Friday, May 08, 2009

Bank Stress Tests - Upbeat or Dismal?

The much anticipated bank tests were released yesterday and they were much more positive than many expected - at least according to The Seattle Times and The New York Times. But not so if you read what Turner Radio Network in their report of 'leaks' of the results http://www.mini-url.me/b4wyhn. According to their leaked source "Of the top nineteen (19) banks in the nation, sixteen (16) are already technically insolvent.". So who are we to believe?

According to the New York Times writer Edmund L Andrews, 10 of the 19 banks scrutinized will have to come up with 75 billion in capital, Bank of America alone has to raise 34.9 billion. So whats a poor little old bank supposed to do under these dire circumstances? Well I hope that it is along the lines of what Timothy Geitner is quoted in the same article - “With the clarity that today’s announcement will bring, we hope banks are going to get back to the business of banking,”. Banking - what a new concept, instead of the real estate holding companies that they have become in recent months.

To get more clarity, I submitted a question to staff writer, Binyamin Appelbaum with the Washington Post in one of their live chat sessions - on this very issue. My question(s) -

"I've gathered from the newly released stress test results that most of our banks need to raise capital. Is there anything that can be done to get them to start selling some of the distressed properties that most seem to be hell bent on holding on to? In my town last week there were 530 distressed listings on our MLS (bank owned, short, foreclosure) out of a total of 706 listings. That's over 75%. Yet if an agent can find a buyer that can actually get a loan, most of the homes available require lien-holder approval and guess what -- they aren't giving it. So the properties just sit and buyers wait until they can't wait anymore. We all know that most homes are undervalued just as they were overvalued 5 years ago, but isn't 50-75% of something better than 100% of nothing? Shouldn't banks get back to lending and get out of the real estate business? Wouldn't that raise capital and also increase prices and value?"

This was his answer to me:

"Officials hope that the results will encourage banks to start selling troubled assets including foreclosed homes.

The logic goes like this: The banks now need to find private investors (to avoid taking money from the government). Those investors want to put money in banks that are in good shape. So the banks have an incentive to clean house, so to speak."

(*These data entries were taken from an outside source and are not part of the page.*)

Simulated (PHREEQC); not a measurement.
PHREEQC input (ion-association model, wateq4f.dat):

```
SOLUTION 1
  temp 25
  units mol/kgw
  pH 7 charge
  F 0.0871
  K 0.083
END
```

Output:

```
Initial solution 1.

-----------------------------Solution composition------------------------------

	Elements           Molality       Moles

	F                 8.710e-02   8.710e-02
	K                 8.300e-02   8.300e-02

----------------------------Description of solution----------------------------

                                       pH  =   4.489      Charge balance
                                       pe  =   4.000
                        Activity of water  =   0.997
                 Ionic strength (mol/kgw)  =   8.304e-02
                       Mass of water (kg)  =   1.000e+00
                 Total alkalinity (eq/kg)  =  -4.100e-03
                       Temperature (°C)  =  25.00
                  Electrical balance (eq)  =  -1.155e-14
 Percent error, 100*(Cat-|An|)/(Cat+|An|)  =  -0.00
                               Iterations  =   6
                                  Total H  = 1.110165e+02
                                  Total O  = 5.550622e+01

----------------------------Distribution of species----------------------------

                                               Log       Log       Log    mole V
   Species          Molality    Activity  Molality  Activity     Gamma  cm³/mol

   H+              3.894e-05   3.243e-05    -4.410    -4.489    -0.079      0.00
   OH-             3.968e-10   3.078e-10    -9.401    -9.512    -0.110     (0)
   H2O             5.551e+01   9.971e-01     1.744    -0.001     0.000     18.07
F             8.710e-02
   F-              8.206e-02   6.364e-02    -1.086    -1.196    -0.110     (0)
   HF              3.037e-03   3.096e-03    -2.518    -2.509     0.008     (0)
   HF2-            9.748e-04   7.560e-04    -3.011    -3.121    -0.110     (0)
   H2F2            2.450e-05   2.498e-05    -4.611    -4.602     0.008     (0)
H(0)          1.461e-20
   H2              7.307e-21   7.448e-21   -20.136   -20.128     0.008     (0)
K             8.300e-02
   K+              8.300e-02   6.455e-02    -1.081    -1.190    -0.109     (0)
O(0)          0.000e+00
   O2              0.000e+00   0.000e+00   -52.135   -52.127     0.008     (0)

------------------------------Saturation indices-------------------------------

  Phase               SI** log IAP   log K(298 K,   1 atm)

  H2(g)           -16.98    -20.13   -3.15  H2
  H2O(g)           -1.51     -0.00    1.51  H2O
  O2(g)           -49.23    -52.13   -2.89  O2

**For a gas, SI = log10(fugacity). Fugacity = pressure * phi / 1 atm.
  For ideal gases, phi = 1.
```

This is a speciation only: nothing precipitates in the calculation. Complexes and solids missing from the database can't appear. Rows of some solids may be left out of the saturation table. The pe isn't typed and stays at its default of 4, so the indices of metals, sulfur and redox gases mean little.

I certainly do hope he's right. It's not bad enough that buyers are having a harder and harder time to get approved. They are required to have higher credit scores, lower debt to income ratios and still subjected to layer upon layer of additional fees. then when they have finally secure a loan - a home is still far from their reach. Gone are the days of 'no doc' loans, stated income loans, sub-prime loans, buyers today are vetted in a way that many of Obama's cabinet nominees have not been, and still no home run. The few home buyers that do venture into the fray,mostly first time buyers, can see the prize, are aware of prices lower than ever before, yet they can't seem to close. Not because their agents aren't working harder than ever, but because most homes are distressed and require lienholder approval - a thing that is more rare than a current homeowner with equity.

Whether banks shore up their capital by selling common stock, converting preferred shares to common stock, with private investors or any combination - it is well past time for them to do as Mr Geithner has suggested - "Let's get back to banking" - and leave real estate to real estate agents and brokers.